Question

An object moving along a horizontal track collides with and compresses a light spring (which obeys Hooke's Law) located at the end of the track. The spring constant is 52.1 N/m, the mass of the object 0.250 kg and the speed of the object is 1.70 m/s immediately before the collision.
(a) Determine the spring's maximum compression if the track is frictionless.
?? m
(b) If the track is not frictionless and has a coefficient of kinetic friction of 0.120, determine the spring's maximum compression.
??m

Answer 1

(a) As it gets compressed by a distance x, the spring does

W = - 1/2 (52.1 N/m) x ²

of work on the object (negative because the restoring force exerted by the spring points in the opposite direction to the object's displacement). By the work-energy theorem, this work is equal to the change in the object's kinetic energy. At maximum compression x, the object's kinetic energy is zero, so

W = ∆K

- 1/2 (52.1 N/m) x ² = 0 - 1/2 (0.250 kg) (1.70 m/s)²

==>   x ≈ 0.118 m

(b) Taking friction into account, the only difference is that more work is done on the object.
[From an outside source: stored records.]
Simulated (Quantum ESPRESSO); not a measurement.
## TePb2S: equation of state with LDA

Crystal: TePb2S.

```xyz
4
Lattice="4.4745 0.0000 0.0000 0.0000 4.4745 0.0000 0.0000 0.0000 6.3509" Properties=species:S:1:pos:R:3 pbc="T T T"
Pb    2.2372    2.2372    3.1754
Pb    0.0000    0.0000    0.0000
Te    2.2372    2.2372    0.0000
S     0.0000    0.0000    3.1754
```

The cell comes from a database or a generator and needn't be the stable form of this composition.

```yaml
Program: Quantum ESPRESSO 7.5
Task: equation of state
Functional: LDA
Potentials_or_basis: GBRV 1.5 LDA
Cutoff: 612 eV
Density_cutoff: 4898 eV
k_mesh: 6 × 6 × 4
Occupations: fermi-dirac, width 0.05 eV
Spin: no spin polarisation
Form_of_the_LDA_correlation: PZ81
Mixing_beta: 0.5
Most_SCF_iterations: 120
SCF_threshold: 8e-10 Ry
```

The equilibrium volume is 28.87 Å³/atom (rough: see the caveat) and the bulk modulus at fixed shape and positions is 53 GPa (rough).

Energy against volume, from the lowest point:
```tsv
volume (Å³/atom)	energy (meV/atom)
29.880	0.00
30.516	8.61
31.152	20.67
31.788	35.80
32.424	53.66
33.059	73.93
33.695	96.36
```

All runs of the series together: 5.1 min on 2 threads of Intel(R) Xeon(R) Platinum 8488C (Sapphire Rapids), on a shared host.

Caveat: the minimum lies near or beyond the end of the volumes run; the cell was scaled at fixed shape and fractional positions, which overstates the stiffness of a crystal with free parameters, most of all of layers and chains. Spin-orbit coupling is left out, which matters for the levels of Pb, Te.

By Newton's second law, the net vertical force on the object is

∑ F = n - mg = 0

where n is the magnitude of the normal force of the track pushing up on the object. Solving for n gives

n = mg = 2.45 N

and from this we get the magnitude of kinetic friction,

f = µn = 0.120 (2.45 N) = 0.294 N

Now as the spring gets compressed, the frictional force points in the same direction as the restoring force, so it also does negative work on the object:

W (friction) = - (0.294 N) x

W (spring) = - 1/2 (52.1 N/m) x ²

==>   W (total) = W (friction) + W (spring)

Solve for x :

- (0.294 N) x - 1/2 (52.1 N/m) x ² = 0 - 1/2 (0.250 kg) (1.70 m/s)²

==>   x ≈ 0.112 m